On Tuesday, Gardner argued that the large amount of media interest in the case presented a significant disadvantage to his client.

The trial was initially moved from Modesto, where the couple had lived, to San Mateo County as a result of the media attention but a second request by the defense to move the trial again to a different county had been denied.

Gardner argued, however, that a significant number of people in San Mateo County were already aware of the case and had preconceived notions of Scott’s guilt.

Nearly half of the 1,000 potential jurors who completed written questionnaires said they had already determined what the verdict should be in the case, he said. Of those, 98% believed Scott was guilty. 

Gardner argued that the motion to move the trial should have been granted in light of the findings of the surveys.

He also argued that information about the case had filled television and radio airwaves for months before the trial. In one instance, according to Gardner, a San Mateo County local radio station took out a billboard with Scott in a jail suit that asked whether he should be considered “man” or “monster.”

"My position in a nutshell: if this isn't an extreme case then what is?" he said, according to KNTV,

Gardner also argued that 12 of the prospective jurors were excused after saying they opposed the death penalty but would still be willing to impose it.

He also argued that legal errors had been made during the trial, referencing one occasion where two jurors were allowed to climb into Scott’s boat and rock it from side to side, The Los Angeles Times reports.

The trial judge also told the defense team that they could not take the boat out into the bay to conduct experiments on whether or not it would capsize while throwing over a weight similar to Laci’s body unless the prosecution was also present for the experiment.

“The right to effective assistance of counsel includes the right to investigate your case in confidence,” he said.

Peterson’s attorneys have also argued that defense attorney Mark Geragos failed to call possible witnesses who could have presented alternate explanations for Laci’s whereabouts that day, including witnesses who saw her walking the family dog and a mailman who said the family’s dog was not at home when he dropped off the mail, according to the local station.

Gardner filed a 423-page document to appeal the conviction in July 2012, CBS SF Bay Area reports.

Scott was arrested shortly after his wife’s body was discovered. He had dyed his hair blonde, was found with $15,000 in cash and was carrying camping equipment and multiple cell phones at the time.

Deputy Attorney General Donna M. Provenzano represented the prosecution on Tuesday, telling the court that there had been a “mountain of evidence” suggesting Scott’s guilt, the paper reports.

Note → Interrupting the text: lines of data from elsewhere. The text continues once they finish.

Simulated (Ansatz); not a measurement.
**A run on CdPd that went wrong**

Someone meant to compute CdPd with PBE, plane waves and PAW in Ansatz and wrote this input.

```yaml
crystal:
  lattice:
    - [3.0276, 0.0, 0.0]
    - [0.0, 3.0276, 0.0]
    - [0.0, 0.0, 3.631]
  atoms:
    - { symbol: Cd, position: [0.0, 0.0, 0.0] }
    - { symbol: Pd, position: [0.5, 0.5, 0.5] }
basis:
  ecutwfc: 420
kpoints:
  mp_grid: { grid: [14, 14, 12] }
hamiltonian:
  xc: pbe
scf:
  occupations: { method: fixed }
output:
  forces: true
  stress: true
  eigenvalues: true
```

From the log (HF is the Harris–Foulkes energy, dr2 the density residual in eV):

According to Provenzano, the law only required the court to overturn the death sentence if it was determined that a prospective juror was dismissed unfairly; however, she said there was “no credible claim” that any of the jurors in the case had been unfair.

“There is no contention in this appeal that that quality of evidence was insufficient,” she said, according to KNTV. “Because it wasn’t.”

The California Supreme Court will likely make its decision on the appeal in the next few months.